So you want a new drop ceiling in your home, and you figure it shouldn’t be too hard to install. Good news – it’s not.
Before you rush out to the nearest Lowes, though, you’re going to need a plan. You’re going to need to know how to layout the grid to hang your ceiling tiles from, and you’ll need to know how much of each part your layout is going to require.
Let’s take a look at how a drop ceiling is constructed, so you can start developing your plan.
How a Drop Ceiling Works
A drop ceiling is pretty straightforward. It consists of a metal grid suspended from the ceiling and a set of tiles that fit inside that grid.
Sounds simple, right? Not quite.
The metal grid consists of three main parts – wall moulding, main beams, and cross-beams or cross tees.
The wall moulding creates the outer barrier for the ceiling. It is screwed into the wall, and it will hold up the panels along the perimeter of the ceiling.
The main beams create the backbone for the ceiling. They are anchored into joists, and they support the weight of the entire ceiling grid. These beams run perpendicular to the joists in the ceiling, and they should be spaced four feet apart.
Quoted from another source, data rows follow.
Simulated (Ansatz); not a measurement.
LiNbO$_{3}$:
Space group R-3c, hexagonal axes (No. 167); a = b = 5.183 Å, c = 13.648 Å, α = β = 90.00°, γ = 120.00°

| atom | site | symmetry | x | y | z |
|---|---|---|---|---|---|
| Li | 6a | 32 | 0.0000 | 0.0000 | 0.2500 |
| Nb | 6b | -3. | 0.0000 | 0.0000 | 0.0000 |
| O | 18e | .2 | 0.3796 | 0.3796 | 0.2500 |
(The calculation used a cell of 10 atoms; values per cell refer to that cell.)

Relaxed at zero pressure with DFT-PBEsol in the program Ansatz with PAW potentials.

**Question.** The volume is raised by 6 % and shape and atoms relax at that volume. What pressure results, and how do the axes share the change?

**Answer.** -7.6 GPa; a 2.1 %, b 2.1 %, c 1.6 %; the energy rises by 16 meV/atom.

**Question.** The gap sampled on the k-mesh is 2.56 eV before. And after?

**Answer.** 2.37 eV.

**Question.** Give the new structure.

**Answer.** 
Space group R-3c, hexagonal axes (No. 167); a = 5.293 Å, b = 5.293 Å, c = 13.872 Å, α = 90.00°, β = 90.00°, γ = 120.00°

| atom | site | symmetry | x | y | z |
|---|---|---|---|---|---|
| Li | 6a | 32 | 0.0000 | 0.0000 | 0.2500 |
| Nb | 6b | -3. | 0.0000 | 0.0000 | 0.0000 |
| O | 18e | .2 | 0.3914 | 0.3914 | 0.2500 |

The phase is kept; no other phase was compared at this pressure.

The cross tees create smaller sections – generally 2′ x 2′ or 2′ x 4′ – that the ceiling tiles actually fit in. They anchor into the main beams or into other cross beams. If your tiles are 2′ x 4′, you’ll only need to use 4′ cross tees. If you use smaller tiles, you’ll need to use a mix of 2′ and 4′ cross tees.
Creating a Diagram
Now that we know how the grid is constructed, we need to layout how the grid will fit into your room. Graph paper would be immensely helpful here.
Start by outlining the perimeter of your room. Make note of which way the joists run, but don’t draw them on the interior of the room – it’ll add a lot of clutter.
Next, you’ll need to calculate how many main beams you’ll need and draw them on the diagram. These beams need to run perpendicular to the joists. Orient your diagram so that the main beams are running top to bottom, and the joists are running left to right, and determine the width of the room.
The main beams should be spaced out at intervals of four feet. To calculate how many beams you’ll need, divide the width of the room by 4. Ignore the remainder – the whole number is the correct number of beams to use.
For example, let’s assume our room is 15 feet wide. 15 divided by 4 is 3. Therefore, we need three beams. Center these on your diagram, space them four feet apart, and draw them in the length of the room.
Tip: If you have an odd number of beams, place the center beam directly in the center of the room. If you have an even number of beams, draw a dotted line in the center of the room and draw in a beam two feet to the right and to the left of that line.
Finally, you’ll need to sketch in the cross tees.
If you chose to use 2′ x 4′ ceiling tiles, you only need to draw in one type of cross tee. You’ll need to use four foot cross tees to span the gap between each of the main beams and the moulding. These should be centered, and placed at an interval of two feet.
Similar to the main beams, you can use division to figure out how many cross tees you’ll need in each row. Divide the length of the room by two and use the whole number. For example, if our room is 17 feet long, we’ll need 8 cross tees. You should also center these the same way – for an odd number of tees, place the center one along the center line of the room, and for an even number of tees offset them by one foot.
If you are using 2′ x 2′ ceiling tiles, you can begin by drawing in the 2′ x 4′ cross tees. However, you’ll need to add a second set of tees. You’ll notice that the 2′ x 4′ cross tees create areas that are too big your tiles – in fact, they are the perfect size for 2 of your tile. Place a 2′ x 2′ cross tee in each rectangle on your diagram.
Estimate the Materials and Cost
With diagram in hand, you’re ready to go purchase your materials and start hanging. Either count up the number of each piece in your diagram, or figure out some fancy math to make it simpler. A bit of simple multiplication and division should do the trick.
To estimate the cost of the project, you’ll need to know how much of each of the following you’ll need:
Moulding (length in feet)
Main Beams (# of 8′ or 12′ pieces)
2′ x 4′ Cross Tees
2′ x 2′ Cross Tee (if applicable)
One last tip. If you’re lazy, and don’t feel like sketching out the diagram by hand, you can cheat. Armstrong, a suspended ceiling manufacturer, offers a free tool on their website to diagram and estimate materials.
Disappointed that you did all that work, when a computer could have done it for you? Don’t be. The better you understand how a drop ceiling goes together and how each of the components fits into the whole, the easier it will be for you to complete the project.